In Brief: House Prices, Food Crisis, Packaging

Weekly Reports | Jun 03 2022

Weekly Broker Wrap: house price decline begins, geopolitical tensions spark food crisis, Australian packaging producers underinvest in capital. 

-Anticipated house price declines begin, experts predict a -15% drop ahead
-Food insecurity looks to increase as geopolitical tension impacts food imports
-Capital expenditure underinvestment by Australian food packaging could lead to competitive disadvantage

By Danielle Austin

House prices decline, soft building approvals suggest risk to construction industry

The -0.3% decline in national house prices in May looks to be just the start of house price declines according to analysts from Morgan Stanley, who predict prices may fall by a further -15% over the next eighteen months. It marks the first decline in house prices since September 2020, and while prices remain 11.7% higher than they were a year ago it is the view of the Morgan Stanley analysts that it is no coincidence the first decline in national house pricing in more than two years has coincided with the first cash rate hike in more than a decade.

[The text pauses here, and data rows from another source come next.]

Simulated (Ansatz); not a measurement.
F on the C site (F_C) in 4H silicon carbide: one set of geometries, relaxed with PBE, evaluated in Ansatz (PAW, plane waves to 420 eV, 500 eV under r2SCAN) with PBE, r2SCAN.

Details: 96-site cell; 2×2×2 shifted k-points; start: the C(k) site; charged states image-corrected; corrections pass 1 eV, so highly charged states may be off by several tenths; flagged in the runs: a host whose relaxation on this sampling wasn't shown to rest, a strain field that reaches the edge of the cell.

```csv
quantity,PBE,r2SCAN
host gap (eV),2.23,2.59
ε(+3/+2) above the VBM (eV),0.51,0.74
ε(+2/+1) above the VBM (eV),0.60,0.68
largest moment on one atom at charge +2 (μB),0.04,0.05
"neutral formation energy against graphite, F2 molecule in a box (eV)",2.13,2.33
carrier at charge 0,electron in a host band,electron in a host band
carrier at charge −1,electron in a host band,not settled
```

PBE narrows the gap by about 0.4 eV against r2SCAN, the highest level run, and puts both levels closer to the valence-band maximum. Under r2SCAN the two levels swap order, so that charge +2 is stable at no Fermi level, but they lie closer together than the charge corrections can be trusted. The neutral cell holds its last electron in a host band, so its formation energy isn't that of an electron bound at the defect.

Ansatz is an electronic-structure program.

Morgan Stanley predicts the cash rate will rise to 1.75% by December, noting imminent rate hikes will have a direct impact on loan serviceability costs and warning investors to expect a -5% decline in house pricing in 2023 and a further -10% decline in 2024.

Declining house prices could also indicate further risk for the construction industry according to the broker. Noting forward building approvals have softened significantly, down -2.4% month-on-month and -32% year-on-year in April, Morgan Stanley anticipates approvals will decline further as house prices fall. While around 230,000 construction projects remained in the national pipeline at the end of 2021, Morgan Stanley highlighted risk around the completion of these projects as costs increase and prices decline, with risk to construction activity translating to risk to the 9% of the workforce directly employed by the industry.

Food import constraints could drive global food crisis

With constraints on global food exports, analysts at ANZ Bank are anticipating food protectionism to increase and food insecurity to worsen, driving a global food crisis that will be detrimental to the United Nation’s goal of zero hunger by 2030.

According to ANZ, the Russia-Ukraine conflict is a major driver of an ongoing global food crisis. Grain exports in particular look to be a challenge, with both Russia and Ukraine major grain exporters having supplied 30% of global wheat supply in recent years. Coinciding with a series of poor grain harvests, particularly in North and South America, inventories of the soft commodity are precarious. With the conflict impacting energy and fertiliser availability, ANZ anticipates another challenging grain harvest ahead.